HI! I’m going to be fishing for opinions here/experiences here, both from you with actual experience and those who are yet contemplating it.
Apollo Federation does great things for GraphQL but GraphQL itself has edges that are sharp and prickly (pun fully intended). I’ll mention just two - namespacing, but there are numerous others (read this proposal of mine if you’re interested).
Now, while I would very much like to get that proposal going faster, it can’t happen immediately and can’t change the past or some other things. We’re at the stage where we:
- May already have legacy GraphQL services that aren’t federation-ready in structure/model and not just directives.
- May want to expose additional or different models (schemas) to specific clients beyond just filtering them down.
- We had our fun with the federation, learned some lessons, and now want to do a better job while retaining the compatibility with existing federation clients and would appreciate help in that respect.
Now, what I’ve done in the past is to perform model/graph transformations at run-time to present a GraphQL schema that appears different from what it is backed by, back in ~2021. Now, that specific case wasn’t federated but the principles are the same and, at least analogous. What I had to do, in order of increasing complexity:
- Rename types to make them more publicly appropriate. This can also be useful for shoehorning namespacing.

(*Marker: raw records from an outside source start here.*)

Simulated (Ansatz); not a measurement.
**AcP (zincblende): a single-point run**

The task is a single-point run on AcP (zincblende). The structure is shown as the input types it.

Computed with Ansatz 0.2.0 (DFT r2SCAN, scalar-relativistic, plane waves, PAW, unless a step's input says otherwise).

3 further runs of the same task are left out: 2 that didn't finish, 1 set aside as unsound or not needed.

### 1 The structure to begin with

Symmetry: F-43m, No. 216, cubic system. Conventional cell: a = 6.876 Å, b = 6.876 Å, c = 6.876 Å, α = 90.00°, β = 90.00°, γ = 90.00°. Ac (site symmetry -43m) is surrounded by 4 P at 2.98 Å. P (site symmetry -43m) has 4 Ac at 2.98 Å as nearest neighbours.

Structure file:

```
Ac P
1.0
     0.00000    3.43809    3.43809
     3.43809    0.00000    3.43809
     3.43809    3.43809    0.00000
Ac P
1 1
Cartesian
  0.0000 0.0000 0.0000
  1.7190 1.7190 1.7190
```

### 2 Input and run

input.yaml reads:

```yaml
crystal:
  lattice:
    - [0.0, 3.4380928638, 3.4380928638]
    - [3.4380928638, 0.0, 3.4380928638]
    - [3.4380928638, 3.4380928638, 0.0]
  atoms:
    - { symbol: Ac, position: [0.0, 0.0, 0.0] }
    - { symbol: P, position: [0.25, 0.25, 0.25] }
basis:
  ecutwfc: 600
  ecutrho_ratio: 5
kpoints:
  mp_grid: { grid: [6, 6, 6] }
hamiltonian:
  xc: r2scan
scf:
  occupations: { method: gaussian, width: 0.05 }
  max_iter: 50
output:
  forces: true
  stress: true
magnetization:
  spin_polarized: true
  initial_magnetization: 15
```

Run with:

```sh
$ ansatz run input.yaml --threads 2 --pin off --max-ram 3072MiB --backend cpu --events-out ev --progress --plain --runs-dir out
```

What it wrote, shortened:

- Remap values - you can easily see how this can work for enums but it also applies to representation forms of other types - dates and timestamps are easy examples, blank strings and magic values misused in place of
null
s, but there are many others. - Transform raw ids into links and, perhaps, hide those raw ids.
- Add extra documentation and directives not present in the source (think sample/test data, requests, ownership, etc)
- Change link cardinality between “…-to-one” and “…-to-many” to align with the future direction. Yes, …to-many can change to …-to-one if it never had more than one value.
- Introduce link shortcuts - these can either expose a longer chain as a single link or apply criteria to match specific values from -to-many mixed bags or a combination of those.
- Rework edge case and error handling, convert/move between in-data embedded errors and GraphQL errors.
- Much of the above on the input/argument side, in the other direction. This gets especially tricky when trying to present a common approach to expressing search criteria across otherwise varied subgraphs.
There are few extra things of interest here:
- This could be done as a wrapper, too.
- It would be nice to be able to run this outside federation too, to test a subgraph in isolation
- This could be used in front of Federation, as a part of the “Contracts” feature too, to add extra power there.
- It could support AOP cross-cutting so that repeated transformational patterns don’t need to be explicitly duplicated and reduplicated, many times (pun intended, again).
- Depending on how it is done, it may form a “core” that could be applied to other connectors, such as REST but also others.
How many of you would consider this helpful, either to continue your federation journey or to eliminate fears of starting one?
I’d be, given time to dedicate to this, very interested in working on the above. Anyone else? Apollo?